Thursday, September 05, 2013

And then we have 1 year.

I have been back to Malaysia for more than 2 years now. But officially, my company Kia Kaha Fitness was registered on this day, 5th of September, 1 year ago. =)

Confused rant few days ago aside, I actually am feeling pretty blessed. To have been given this opportunity to blossom as an Entrepreneur. To learn the tricks of the trade, stand on my own two feet, make my own decisions and call my own shots. To meet the many wonderful people that have made me feel so happy to be Karen Siah, Personal trainer and Fitness Instructor, as well as those who showed me the ways to better myself in every way.

I have endless gratitude to my parents and brothers, for without them many of my endeavours would have stopped short. I thank them for every single time they have egged me on. To my boyfriend and all my friends who have put up with my first few training sessions (while having a lack of experience), for those who signed up with me and went through my arduous sessions, I truly appreciate your support =) ALso thanks a million for the recommendations that you have sent my way. I hope to repay you with coffee, pints of Guiness or dinner as often as possible =)

1 year is a milestone, but most definitely nothing to shout about. The journey is just starting and I intend to make it a long and joy-filled one, with many a food for the soul and many a time for laughter :)

Monday, September 02, 2013

I feel bleh.

I think I should start blogging here again. Because I am starting to feel a little bleeehhh. Maybe this is my quarter life crisis. Maybe this is Life as we all know it, but I have not quite accepted it.

I read and see pictures about marathons and runs and races that have past. Friends and acquaintances take part and rave about it. I have this sinking feeling that I should be the one taking part in these runs. I miss doing that and being in the atmosphere of it all. Yet I feel the act of running simply growing stale. I feel like I need to do something else to feed me the same endorphin and adrenaline to stimulate my passion for these things again. But the things I want to do take time and money and I feel like time and money always have better places to be channeled into than my hobbies. Being a grown up sux.

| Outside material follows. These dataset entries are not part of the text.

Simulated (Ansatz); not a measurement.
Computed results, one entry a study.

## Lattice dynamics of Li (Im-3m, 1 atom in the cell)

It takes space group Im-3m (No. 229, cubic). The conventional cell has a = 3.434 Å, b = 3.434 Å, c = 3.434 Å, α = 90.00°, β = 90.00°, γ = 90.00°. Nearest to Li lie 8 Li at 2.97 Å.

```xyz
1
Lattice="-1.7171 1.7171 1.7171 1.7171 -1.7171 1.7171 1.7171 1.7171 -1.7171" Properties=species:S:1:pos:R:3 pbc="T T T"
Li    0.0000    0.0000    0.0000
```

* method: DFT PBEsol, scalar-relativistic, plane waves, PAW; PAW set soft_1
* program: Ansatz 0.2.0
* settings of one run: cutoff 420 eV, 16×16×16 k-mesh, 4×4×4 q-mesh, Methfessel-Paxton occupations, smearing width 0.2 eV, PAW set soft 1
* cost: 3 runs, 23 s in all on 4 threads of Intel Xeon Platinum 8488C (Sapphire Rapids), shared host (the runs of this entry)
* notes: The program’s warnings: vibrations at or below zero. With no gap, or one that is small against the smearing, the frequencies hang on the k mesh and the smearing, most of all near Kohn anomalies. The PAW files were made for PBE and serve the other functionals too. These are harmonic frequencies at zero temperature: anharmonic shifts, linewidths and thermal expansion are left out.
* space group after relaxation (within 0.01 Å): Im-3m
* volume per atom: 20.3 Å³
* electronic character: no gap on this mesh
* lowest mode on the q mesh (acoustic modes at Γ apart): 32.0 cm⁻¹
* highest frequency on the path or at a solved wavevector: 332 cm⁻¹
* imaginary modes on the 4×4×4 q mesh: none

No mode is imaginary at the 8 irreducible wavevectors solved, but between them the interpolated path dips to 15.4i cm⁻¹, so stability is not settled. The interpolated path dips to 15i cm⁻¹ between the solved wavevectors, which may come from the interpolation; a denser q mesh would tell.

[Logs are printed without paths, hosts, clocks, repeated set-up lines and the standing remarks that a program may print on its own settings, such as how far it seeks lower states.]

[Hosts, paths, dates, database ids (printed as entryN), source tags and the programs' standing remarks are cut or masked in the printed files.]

I am jealous. Of friends and peers who can own nice flash cars, buy homes, invest in businesses, get married and plan a family. I don't like trailing behind. I like trendsetting. I like jet-setting. I like telling people about things I have done. I don't like listening in awe.

And what happened to running a marathon in a different country every year? I forgot that little thing called Cost when I made that plan. Why does everything cost so much? I am letting my years slip me by.

Life is good but it isn't really panning out the way I had hoped. Not fast enough at least.

I need more money. I need to have more purpose.